Find Indices With Index and Value Difference I

Find Indices With Index and Value Difference I - Problem

Imagine you're a data analyst looking for two specific data points in a dataset that satisfy both positional and value-based criteria!

Given a 0-indexed integer array nums of length n, along with two threshold values:

indexDifference - minimum distance between positions
valueDifference - minimum difference between values

Your mission: Find two indices i and j (both in range [0, n-1]) such that:

Position constraint: abs(i - j) >= indexDifference
Value constraint: abs(nums[i] - nums[j]) >= valueDifference

Return: An array [i, j] if such indices exist, otherwise [-1, -1]

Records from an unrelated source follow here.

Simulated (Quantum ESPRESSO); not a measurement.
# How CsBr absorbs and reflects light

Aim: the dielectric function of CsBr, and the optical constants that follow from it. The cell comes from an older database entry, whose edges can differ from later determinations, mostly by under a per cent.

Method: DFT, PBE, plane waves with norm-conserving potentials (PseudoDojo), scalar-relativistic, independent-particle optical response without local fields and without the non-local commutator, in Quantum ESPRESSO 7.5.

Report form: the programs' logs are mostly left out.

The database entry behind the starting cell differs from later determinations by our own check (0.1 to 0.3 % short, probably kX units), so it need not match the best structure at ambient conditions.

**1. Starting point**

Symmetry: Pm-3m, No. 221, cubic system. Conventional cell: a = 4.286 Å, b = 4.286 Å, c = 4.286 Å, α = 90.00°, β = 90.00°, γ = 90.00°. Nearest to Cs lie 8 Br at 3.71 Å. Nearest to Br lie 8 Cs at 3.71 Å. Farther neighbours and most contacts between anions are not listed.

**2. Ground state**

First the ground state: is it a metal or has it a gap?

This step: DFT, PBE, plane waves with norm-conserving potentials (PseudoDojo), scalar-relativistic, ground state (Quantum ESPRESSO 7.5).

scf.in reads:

Note: Multiple valid pairs may exist - return any one of them. The indices i and j can be equal.

Input & Output

example_1.py — Basic Case

$ Input: nums = [5,1,4,1], indexDifference = 2, valueDifference = 4

› Output: [0,3]

💡 Note: Indices 0 and 3 satisfy both conditions: |0-3| = 3 ≥ 2 (index difference) and |5-1| = 4 ≥ 4 (value difference)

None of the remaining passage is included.